For the second question could we say that it is greedy search? To get interesting results from the character language model, could we use np.random.choice according to the softmax probability distribution at the output layer

That is a good idea!

I have a question on the implementation of exercise 2.

For simplification, take step2 as an example (assume K=2): we need to calculate the P(A,y2∣c) and P(C,y2∣c). However, the context c is dependent on the previous decoder input. I.e, the choice of A over C from step 1 will result in different hidden states, and thus different context c.

So, is it necessary to load and restore the whole model internal state (variables) seperately for the calculation of P(A,y2∣c) and P(C,y2∣c) respectively ?

Many thanks !

After equation 9.8.4 the following is mentioned:

Since a longer sequence has more logarithmic terms in the summation of (9.8.4), the term in the denominator penalizes long sequences.

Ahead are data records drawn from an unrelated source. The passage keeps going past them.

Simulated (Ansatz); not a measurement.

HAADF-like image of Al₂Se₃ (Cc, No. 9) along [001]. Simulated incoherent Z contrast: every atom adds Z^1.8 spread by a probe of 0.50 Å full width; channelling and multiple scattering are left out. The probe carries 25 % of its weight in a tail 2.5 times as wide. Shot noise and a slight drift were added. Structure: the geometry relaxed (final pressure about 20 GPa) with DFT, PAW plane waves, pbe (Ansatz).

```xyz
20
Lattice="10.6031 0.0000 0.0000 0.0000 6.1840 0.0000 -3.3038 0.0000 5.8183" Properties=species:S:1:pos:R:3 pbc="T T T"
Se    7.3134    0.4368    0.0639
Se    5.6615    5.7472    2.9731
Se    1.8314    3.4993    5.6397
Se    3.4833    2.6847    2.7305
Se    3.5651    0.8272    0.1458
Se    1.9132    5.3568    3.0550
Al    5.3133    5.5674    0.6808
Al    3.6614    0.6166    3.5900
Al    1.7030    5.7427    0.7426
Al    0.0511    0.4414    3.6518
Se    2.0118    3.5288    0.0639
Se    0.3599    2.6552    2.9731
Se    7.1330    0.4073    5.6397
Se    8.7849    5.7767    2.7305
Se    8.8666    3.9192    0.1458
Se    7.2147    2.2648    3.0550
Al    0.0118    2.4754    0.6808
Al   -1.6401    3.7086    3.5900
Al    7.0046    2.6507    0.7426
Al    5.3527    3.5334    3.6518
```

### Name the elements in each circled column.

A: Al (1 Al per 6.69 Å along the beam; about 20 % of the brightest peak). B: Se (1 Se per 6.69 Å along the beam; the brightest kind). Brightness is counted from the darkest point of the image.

Given the use of the word penalizes this seems to assume that the terms been added are positive and thus that the summation will be larger for longer sequences all else equal. However, the logarithm of a probability will be negative. So longer sequences will sum more negative terms which will make the summation smaller all else equal. This is quite evident if we think of the original multiplication of probabilities (before taking log); the more terms between 0 and 1 you multiply the smaller the result will be. My point is that 1/L^alpha is actually aiding longer sequences, not penalizing them, by making the result less negative. So I think the wording could be improved here. If you agree I’d be happy to start a pull request with a proposal.